As crowds chanted on the streets, Burhan met in Khartoum with United Nations special representative Volker Perthes, with the envoy urging him “to end the violence that accompanies the demonstrations”, according to state media.
The UN, which has launched talks between factions in a bid to resolve the crisis, has constantly warned the authorities against using force to stop political protests.
Activists have called for further protests with rallies planned for Saturday and Monday.
Sudan’s authorities have repeatedly denied using live ammunition against demonstrators, reporting scores of security officers have been wounded and a police general was stabbed to death.
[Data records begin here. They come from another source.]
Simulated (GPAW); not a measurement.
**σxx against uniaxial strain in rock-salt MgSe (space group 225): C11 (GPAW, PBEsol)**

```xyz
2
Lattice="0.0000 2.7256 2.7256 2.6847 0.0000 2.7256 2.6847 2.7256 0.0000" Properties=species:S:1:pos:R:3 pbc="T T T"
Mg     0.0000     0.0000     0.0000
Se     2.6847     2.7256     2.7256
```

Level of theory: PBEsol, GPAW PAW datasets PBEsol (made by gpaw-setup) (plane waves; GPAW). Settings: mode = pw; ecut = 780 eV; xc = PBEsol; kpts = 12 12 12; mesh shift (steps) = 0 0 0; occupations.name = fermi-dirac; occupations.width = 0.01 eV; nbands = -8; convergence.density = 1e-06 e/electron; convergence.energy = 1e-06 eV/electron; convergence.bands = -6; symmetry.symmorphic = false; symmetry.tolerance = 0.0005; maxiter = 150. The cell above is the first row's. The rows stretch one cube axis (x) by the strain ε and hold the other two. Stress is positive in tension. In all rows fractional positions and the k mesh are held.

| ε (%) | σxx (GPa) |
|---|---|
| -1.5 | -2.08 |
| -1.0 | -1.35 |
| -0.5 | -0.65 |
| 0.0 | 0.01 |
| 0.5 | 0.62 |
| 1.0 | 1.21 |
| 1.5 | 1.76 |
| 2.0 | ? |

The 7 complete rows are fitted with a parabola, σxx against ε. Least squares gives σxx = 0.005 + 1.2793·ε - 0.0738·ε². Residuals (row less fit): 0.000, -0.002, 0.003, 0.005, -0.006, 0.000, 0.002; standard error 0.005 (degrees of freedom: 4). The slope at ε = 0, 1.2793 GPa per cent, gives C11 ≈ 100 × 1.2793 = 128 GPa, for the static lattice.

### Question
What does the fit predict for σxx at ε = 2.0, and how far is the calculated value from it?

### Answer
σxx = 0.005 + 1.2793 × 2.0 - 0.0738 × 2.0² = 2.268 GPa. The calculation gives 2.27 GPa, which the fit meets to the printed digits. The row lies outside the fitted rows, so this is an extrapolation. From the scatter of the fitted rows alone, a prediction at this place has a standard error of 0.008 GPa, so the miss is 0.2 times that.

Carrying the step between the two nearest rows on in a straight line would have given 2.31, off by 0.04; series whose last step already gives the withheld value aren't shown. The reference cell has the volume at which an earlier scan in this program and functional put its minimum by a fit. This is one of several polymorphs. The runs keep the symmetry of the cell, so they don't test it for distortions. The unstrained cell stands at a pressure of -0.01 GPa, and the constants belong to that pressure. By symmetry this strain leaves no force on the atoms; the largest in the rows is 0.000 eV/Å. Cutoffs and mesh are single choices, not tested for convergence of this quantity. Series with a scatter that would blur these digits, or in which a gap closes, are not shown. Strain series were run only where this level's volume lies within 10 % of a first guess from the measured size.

However, the authorities said they had recently “confiscated” rifles from some officers who were seen using them in videos circulating on social media.
HRW said it had detailed violence that took place on January 17 when at least eight protesters were killed, the second deadliest day since the coup.
One 26-year-old protester told HRW how police fired the metal tear gas canisters at people, which can cause severe injury at close quarters.
“As we retreated to find cover from the tear gas, I was hit in the back by a canister,” the protester told HRW. “I also saw two other protesters being hit in the head and chest.”
Another protester reported that “there was no warning nor provocation from our side” before police opened fire.
Sudan, which was already in the grip of a dire economic crisis before the coup, has seen vital foreign aid cut as part of the international community’s condemnation of the takeover.
Washington, which suspended $700 million in assistance to Sudan after the coup, has warned that a continued crackdown by the authorities would have “consequences”.
On Tuesday, US Assistant Secretary of State, Molly Phee, said she had “made clear to military leaders, we in concert with our partners are prepared to apply additional costs should the current pattern of violence continue”.
The United States was “reviewing the full range of traditional and non-traditional tools at our disposal to further reduce the funds available to Sudan’s military regime,” she added.
Sudan’s military controls vast business enterprises, ranging from poultry farming to construction.
Phee said the US planned “to isolate its military-controlled companies, and to increase the reputational risk for any who choose to continue to engage in ‘business-as-usual’ with Sudanese security services”.